Web Content Accessibility Guidelines (WCAG)
An internationally recognized set of guidelines published by the W3C that defines how to make web content more accessible to people with disabilities, organized around four principles: perceivable, operable, understandable, and robust.
WCAG is organized into three conformance levels: Level A (minimum accessibility), Level AA (the standard most regulations reference), and Level AAA (the highest level, often impractical for entire sites). The current version, WCAG 2.2, contains 86 success criteria across the four POUR principles.
Key criteria that QA teams commonly test include: text alternatives for images (1.1.1), color contrast ratios (1.4.3), keyboard accessibility (2.1.1), focus order (2.4.3), error identification in forms (3.3.1), and name/role/value for custom components (4.1.2). WCAG 2.2 added new criteria for focus appearance, dragging movements, and consistent help placement.
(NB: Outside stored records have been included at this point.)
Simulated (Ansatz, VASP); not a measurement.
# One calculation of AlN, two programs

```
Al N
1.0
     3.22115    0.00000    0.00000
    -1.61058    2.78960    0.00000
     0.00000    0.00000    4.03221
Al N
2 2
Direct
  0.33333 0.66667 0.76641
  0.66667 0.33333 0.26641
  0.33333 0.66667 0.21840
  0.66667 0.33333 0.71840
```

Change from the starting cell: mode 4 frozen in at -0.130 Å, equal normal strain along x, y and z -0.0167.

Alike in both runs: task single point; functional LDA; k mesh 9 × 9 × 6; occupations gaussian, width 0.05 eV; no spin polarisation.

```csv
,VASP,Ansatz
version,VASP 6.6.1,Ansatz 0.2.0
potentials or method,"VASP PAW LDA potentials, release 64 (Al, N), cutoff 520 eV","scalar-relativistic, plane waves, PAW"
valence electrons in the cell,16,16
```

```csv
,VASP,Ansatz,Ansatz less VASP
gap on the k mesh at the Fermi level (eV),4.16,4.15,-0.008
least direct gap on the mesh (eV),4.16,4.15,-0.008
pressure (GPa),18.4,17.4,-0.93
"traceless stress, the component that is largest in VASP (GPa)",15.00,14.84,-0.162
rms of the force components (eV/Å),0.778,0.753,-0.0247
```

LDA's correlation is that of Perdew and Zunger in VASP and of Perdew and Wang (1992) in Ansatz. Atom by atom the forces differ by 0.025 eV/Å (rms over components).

Why It Matters for QA Teams
WCAG is the standard referenced by nearly every accessibility law worldwide, including the ADA, EAA, and Section 508. QA teams must know WCAG to test effectively and to communicate issues in terms that developers and legal teams understand.
Example
A QA engineer tests a form against WCAG 2.2 AA and finds three violations: error messages are conveyed only by color (fails 1.4.1 Use of Color), the submit button has a contrast ratio of 2.8:1 instead of the required 4.5:1 (fails 1.4.3 Contrast), and required fields are not programmatically indicated (fails 1.3.1 Info and Relationships).